I've held my tongue for all of middle school, all of high school, all of college.
I smile and nod politely, I pretend like I care.
But here's the truth–I don't care how tan you are. Really. I don't.

I know that I have the voice of a white cheerleader named Tiff, but I am indeed proudly African American and from the darker end of the spectrum of my race. I've always had at least four white best friends though so I've had to hear about tanning since my social life started really.
So here are some things that I've always wanted to say to my tanorexic friends:
-You always look the same to me whether you are brown or whiter than white. You're still WHITE.
- Everyone gets darker in the sun, so please stop wowing over my tan lines. It makes you sound ignorantly racist.
- Peeling is disgusting. Please do it in the bathroom, and not on my couch.
- I have no need to be at the beach from 8 in the morning until the sun goes down so please let me sleep. I'll see you at the beach around 1.
-Never again put your arm next to mine to compare. Once again your ignorant racism is showing.
-This has nothing to do with tanning but needs to be said: PLEASE GET OVER THE BLACK THONGS UNDER WHITE SHORTS. We can see it and no one needs that on the way to work in the morning. No one.
And I'd like to end with a personal tanning story:
I'm a sucker for a sale. So naturally when I went to Duane Reade to pick up dental floss on Sunday, it's only natural that I'd come out of the store with said floss……and a new ionic hair dryer with brush and comb attatchments…..and a new bottle of Nivea lotion.
The hair dryer and the floss are treating me well.

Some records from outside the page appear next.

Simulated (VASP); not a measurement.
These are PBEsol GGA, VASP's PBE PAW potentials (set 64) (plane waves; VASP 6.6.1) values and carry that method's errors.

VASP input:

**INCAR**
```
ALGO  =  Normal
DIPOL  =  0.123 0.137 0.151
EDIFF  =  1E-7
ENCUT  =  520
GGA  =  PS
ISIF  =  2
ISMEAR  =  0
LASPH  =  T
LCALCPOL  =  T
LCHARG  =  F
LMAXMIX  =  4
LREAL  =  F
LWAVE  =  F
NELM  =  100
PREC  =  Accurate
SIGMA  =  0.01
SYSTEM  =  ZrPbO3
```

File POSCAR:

The lotion? Things started out fabulously but now……well, the lotion, not so much.
I didn't need lotion. In fact, I have maybe three half full bottles each of Nivea and Skin Milk (my fav brands) in my bathroom at this moment. In fact, I am a little more than compulsive when it comes to bath products. If its on sale I'll buy it even if I already have it at home. This is where my cheapness becomes a little retarded since I'm buying what I don't need. But $4 for lotion or body wash or shampoo or in shower body lotion can't be passed up. At least not by me.
So not only was this lotion $4, it claimed that within a week, I would have a sun kissed glow. Mostly I just liked the smell and the packaging.
This morning, I'm in the shower and I notice all these spots on my hands. Thinking that it's dirt, I start to scrub furiously. It wasn't coming off.
I get out of the shower and dry off and tell myself not to think about it. It's just dry skin and I'll put on some lotion and clear it right up. I pick up the lotion and as I'm slathering it all over my body I glance down and actually read the label.
This is how I found out that "sun kissed glow" means SELF TANNER.
And now the only part of me that could get "tan" is splotched with light brown. This is how God teaches me not to waste.